13 February 2009

We don't need your education

I'm not a breeder; I'm the "cool aunt." Well, I think I'm cool - I still roughhouse with the nieces & nephews, I'm tattooed, and I'm the one who got first-born nephew, at age two, to say, "Piss off, mommy!" His mommy, referred to here as "Sister Christian" has four boys and one girl, ranging from 1 to 17 years. My other sis', "Sister Hippy" has a pre-teen daughter, Hippy Jr. This brief background to explain how I learned of "All Things Girl," a workbook series for "tweens" and their moms, written by some probably very nice Catholic ladies who are into fashion, media, and indoctrinating the next generation. They also have a companion book for boys, "All Things Guy." Sister Christian tho't Hippy Jr. would like "All Things Girl," and Sister Hippy forwarded the link to me.

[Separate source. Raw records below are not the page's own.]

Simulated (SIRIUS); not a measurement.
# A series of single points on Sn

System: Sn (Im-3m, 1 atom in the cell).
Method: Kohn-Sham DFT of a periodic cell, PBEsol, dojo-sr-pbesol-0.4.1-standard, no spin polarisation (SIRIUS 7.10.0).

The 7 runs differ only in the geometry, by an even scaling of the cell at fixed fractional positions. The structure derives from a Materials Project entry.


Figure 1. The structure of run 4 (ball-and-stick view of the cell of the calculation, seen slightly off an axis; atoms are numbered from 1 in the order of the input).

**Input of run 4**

There are so many things I could point to and laugh in the series, it would take me longer than I want to spend on this, plus I'm typing on the non-ergo keyboard, don't have the wrists or patience to do a complete examination. But I did take screen shots to aid in the "Girls" vs "Guys" comparison.

The titles in the "All Things Girls" series include "Friends, Boys and Getting Along", "Mirror, Mirror, on the Wall, What is Beauty After All?" "Girls Rock", "Mind Your Manners", and "Modern and Modest." The single boys' title they have so far is "All Things Guy, A Guide to Becoming a Man that Matters". Do you see where I might be going with this?

The good stuff is in the book descriptions. Each book in the girls' series has (from the website):
  • An Introduction to the Dignity of the Person
  • A Media Chapter by Catholic Author and Media Specialist, Teresa Tomeo
  • A Virtue Expanded and Explained with Practical tips on how to Live it
  • A Plan of Life to help Girls Incorporate Prayer into their Daily Lives
  • An Examination of Conscience unique to the Virtue in the book
  • A Saint Story called “A Girl Like Me”
  • Quizzes, Games, Recipes, Crafts
The "Girls" description:


Beauty, prayer, craft projects, virtue. That's what little girls are made of. Oh, and learning not to be mean to your friends.

And for boys:



This "talks to boys in their own language" about the body, prayer, and even "Boys in the Kitchen" - can't tell if that's encouraging them to cook or to clean up after the girls (recipes are featured in the girls' books). As the title says, theirs is a guide to becoming a "man that matters." But "Basic Combat Training" - where does that come into a pre-teen boys life, outside X-box games? How come the girls don't get that? Although I suspect that if they had included such a section for girls, it would have been called "self-defense for virtue maintenance."

So the girls are learning to be beautiful, virtuous, modest, mannerly and faithful... girls. The boys are learning to be MEN, men that MATTER. And possibly cook. AND they get to kick ass.

My parents raised five kids: three girls and two boys; I'm the oldest. As adults, we run the spectrum from atheist (me), to Catholic anarcho-pacifist/anti-nuke activist (middle brother/oldest boy) to S.C. the baby sister. Besides a devout Catholic upbringing, my parents did teach us to be thoughtful, to have and act on our convictions. That foundation led me to conclude their [all] religion was a bunch of crap, while S.C. became a fundamentalist Catholic. Go figure.

Wonder S.C.'s five kids are gonna turn out like. They are really good kids, so far. We'll see what happens when the oldest goes off to college next year. To a "faithful" Catholic school, of course - Notre Dame's not Catholic enough. She's given them the same religious structure we were brought up with, and then some - they're all getting home schooled, whereas we just attended parochial school up to high school.

I have an idea - at least I'm hoping - that S.C.'s only girl will not be all holy sugar-spice niceness. Born smack in the middle of four brothers, she's a toughie in a pink dress and stands up to the boys. She may be a sweet little Catholic girl who loves her girlie clothes and toys, but she can already KICK ASS.

Oh, and in case you're curious about Sister Hippy's reception of this crazy link, I'll quote her:
Think I should write back and say thanks, but no thanks since I just gave the kid a planned parenthood platinum card? ;-)

I love Sister Hippy - she funny, funny, girl.